As he recalls in the introduction to Two Plays: The Basic Training of Pavlo Hummel and Sticks and Bones, Rabe says that when he returned from Vietnam it was six months before he thought seriously of writing; he began only when he realized “there was nothing else to do with the things I was thinking.” Rabe returned to Villanova to complete his master’s degree, afterwards holding a variety of jobs, including feature writer for the New Haven Register and assistant professor at Villanova. In 1969 he married Elizabeth Pan, a laboratory technician. The couple had a son, Jason, but the marriage ended in separation. (Rabe later married actress Jill Clayburgh in March, 1979.)

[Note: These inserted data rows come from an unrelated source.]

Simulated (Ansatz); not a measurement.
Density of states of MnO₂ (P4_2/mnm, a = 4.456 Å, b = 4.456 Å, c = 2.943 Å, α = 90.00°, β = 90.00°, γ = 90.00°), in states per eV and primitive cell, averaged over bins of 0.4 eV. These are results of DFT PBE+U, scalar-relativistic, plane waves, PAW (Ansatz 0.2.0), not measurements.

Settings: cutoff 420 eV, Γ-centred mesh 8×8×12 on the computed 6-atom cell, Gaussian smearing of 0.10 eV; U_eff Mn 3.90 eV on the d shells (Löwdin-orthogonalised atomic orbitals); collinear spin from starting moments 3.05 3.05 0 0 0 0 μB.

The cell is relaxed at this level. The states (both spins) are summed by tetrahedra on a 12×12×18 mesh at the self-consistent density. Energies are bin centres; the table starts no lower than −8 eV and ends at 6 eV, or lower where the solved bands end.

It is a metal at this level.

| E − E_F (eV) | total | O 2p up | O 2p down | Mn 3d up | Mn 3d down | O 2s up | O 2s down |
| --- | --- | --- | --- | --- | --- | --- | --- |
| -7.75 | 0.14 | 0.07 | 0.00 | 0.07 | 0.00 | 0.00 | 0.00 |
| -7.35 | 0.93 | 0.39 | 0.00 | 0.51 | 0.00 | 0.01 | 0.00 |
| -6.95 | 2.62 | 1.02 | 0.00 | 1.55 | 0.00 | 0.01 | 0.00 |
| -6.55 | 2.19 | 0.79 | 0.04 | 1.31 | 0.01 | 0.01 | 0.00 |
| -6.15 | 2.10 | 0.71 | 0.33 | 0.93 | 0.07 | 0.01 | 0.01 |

Rabe made an impressive theatrical debut in 1971, with the professional productions of his plays The Basic Training of Pavlo Hummel and Sticks and Bones. The plays were received enthusiastically as challenging explorations of America’s involvement in Vietnam written by a soldier who had served there. The success of these two plays assured Rabe’s place in the contemporary American theatre, a reputation later cemented by Streamers (1976), widely considered to be his most accomplished play. The three plays are taken collectively as Rabe’s “Vietnam trilogy,” although they were not conceived or executed as a cohesive cycle.
Rabe’s Vietnam plays are full of dark humor and stark images, expressing with lyrical and symbolic language the rage of alienated characters. The most well-known of Rabe’s other dramatic works are In the Boom Boom Room (1973), about the humiliation and exploitation of a female go-go dancer, and Hurlyburly (1984), a bitter comedy about the Hollywood entertainment industry. Rabe’s other works include the plays The Orphan (first produced 1974), The Crossing (a one-act, produced at Villanova around 1963 and professionally in 1976), and Goose and Tomtom (written 1978, produced 1982).
In addition to adapting several of his own works to film (including Streamers), Rabe has written screenplays for the films I’m Dancing as Fast as I Can, Casualties of War, and others. The many honors Rabe has received during his playwriting career include an Obie Award, a Drama Desk Award, and a Drama Guild Award — all for Pavlo Hummel. He has also won an Antionette (“Tony”) Perry Award for Best Play (for Sticks and Bones), a New York Drama Critics Circle Award for Best American Play (for Streamers), as well as a Rockefeller grant and a Guggenheim fellowship.